“What if you slept
and what if in your sleep you dreamed
and what if in your dream you went to heaven
and there you plucked a strange and beautiful flower
and what if when you awoke
you had the flower in your hand?
Oh, what then?”
~ Samuel Taylor Coleridge
Today, I finally downloaded these flower images taken some time ago and left forgotten on my camera while I negotiated my way through a stressful few weeks. As I watched the bright, happy images appear one after the other in the filmstrip on my processing screen, I felt an instant calm pervade my mind.
There is something so uplifting about gazing upon the visage of a flower ... something that is so tangible yet at the same time so difficult to explain.
I guess that is why I spend way too much time wandering through nature reserves, flower markets and gardens to photograph these magnificent subjects that link us to the earth and allow us to witness the miracle of creation over and over again.
Right from the tiny bright green shoots pushing their way up through the earth in the Spring and maturing into glossy green buds that open and unfurl, revealing their exquisite flowers …
… through to the magnificent orange, gold and red hues of the Autumn leaves falling from the trees to make way for the delicate blossoms of the new season, there is always something magical in the floral world to feed the soul.
Among the many joys I have found in photographing flowers and plants is the anticipation of the changes in light, colour and texture that each new hour, day and season brings.
On the occasions when I have returned the next day to a favourite location, I have found everything to be totally different from the day before – the flowers that were just buds the day before were gloriously open the next morning; the slight breeze that arose overnight gave a new sense of movement and dance to the images from that day; a softer light, filtered through the few gathered clouds played with the bright colours of the petals and imparted a tender, more sensitive feel to the resulting images; and a dull overcast sky the next day deepened the colours and brought out the finer textures and patterns of the plants.
This is the magic of the floral world for me – watching as nature reveals her secrets. Somehow all the stresses and concerns of my everyday life fade into the distance and for a short while I feel incredibly alive, aware and totally in the moment.
Flowers have always been valued for their inspirational beauty and soul-enriching properties and have been depicted in art, literature and music in all religions and in all cultures since the beginning of time.
In Greek mythology, Roses were supposed to have been created when the tears of Aphrodite, the Greek goddess of love, were mixed with the blood of her wounded lover, Adonis. On the other hand, the Romans believed that the rose was created from the blood of Venus.
Henry David Thoreau, American artist, naturalist and essayist believed that we should measure our own health by our sympathy with nature. “If there is no response in you to the awakening of nature – if the prospect of an early morning walk does not banish sleep, if the warble of the first bluebird does not thrill you – know that the morning and spring of your life has passed. Thus may you feel your pulse.”

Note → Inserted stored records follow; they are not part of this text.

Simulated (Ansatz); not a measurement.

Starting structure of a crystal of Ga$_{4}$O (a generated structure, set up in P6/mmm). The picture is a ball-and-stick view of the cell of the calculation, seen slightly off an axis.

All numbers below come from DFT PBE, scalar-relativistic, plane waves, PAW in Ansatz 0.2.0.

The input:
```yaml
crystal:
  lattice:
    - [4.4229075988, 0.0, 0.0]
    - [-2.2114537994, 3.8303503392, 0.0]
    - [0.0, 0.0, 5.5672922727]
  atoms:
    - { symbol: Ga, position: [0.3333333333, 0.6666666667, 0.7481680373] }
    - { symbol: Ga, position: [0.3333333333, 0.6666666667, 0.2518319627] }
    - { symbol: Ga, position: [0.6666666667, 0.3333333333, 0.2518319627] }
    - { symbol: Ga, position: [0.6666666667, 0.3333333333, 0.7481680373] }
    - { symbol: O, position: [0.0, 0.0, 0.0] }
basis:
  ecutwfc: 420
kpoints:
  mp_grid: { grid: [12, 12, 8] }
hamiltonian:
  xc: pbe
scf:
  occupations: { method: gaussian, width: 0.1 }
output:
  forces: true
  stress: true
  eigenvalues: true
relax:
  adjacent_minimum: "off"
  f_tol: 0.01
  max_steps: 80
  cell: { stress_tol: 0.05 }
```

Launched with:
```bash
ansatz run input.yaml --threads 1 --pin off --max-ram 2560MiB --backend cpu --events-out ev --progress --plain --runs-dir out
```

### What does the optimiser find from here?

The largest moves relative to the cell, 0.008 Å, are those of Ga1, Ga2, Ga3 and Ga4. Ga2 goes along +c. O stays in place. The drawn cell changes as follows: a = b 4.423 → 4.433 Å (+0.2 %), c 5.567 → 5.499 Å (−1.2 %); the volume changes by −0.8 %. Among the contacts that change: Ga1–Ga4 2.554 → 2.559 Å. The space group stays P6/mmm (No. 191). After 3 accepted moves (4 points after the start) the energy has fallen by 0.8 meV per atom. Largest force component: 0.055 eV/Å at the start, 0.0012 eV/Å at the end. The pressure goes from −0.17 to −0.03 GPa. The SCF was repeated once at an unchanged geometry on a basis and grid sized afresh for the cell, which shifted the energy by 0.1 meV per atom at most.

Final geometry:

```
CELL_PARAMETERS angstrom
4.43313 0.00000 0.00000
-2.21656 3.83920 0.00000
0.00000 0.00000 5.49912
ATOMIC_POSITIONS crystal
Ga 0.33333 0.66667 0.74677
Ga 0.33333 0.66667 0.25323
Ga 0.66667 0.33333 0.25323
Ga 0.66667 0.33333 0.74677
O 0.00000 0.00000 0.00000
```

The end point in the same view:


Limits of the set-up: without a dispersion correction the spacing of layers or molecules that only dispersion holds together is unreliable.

In another excerpt from one of his journals, Thoreau reminds us that “Heaven is under our feet as well as over our heads” and we should take the time to make our acquaintance with nature, to know her moods and manners. He said often that "one of the most attractive things about flowers was their beautiful reserve".
And perhaps we should all take a little advice from Kahlil Gibran who said:
"Be like the flower. Turn your face to the sun."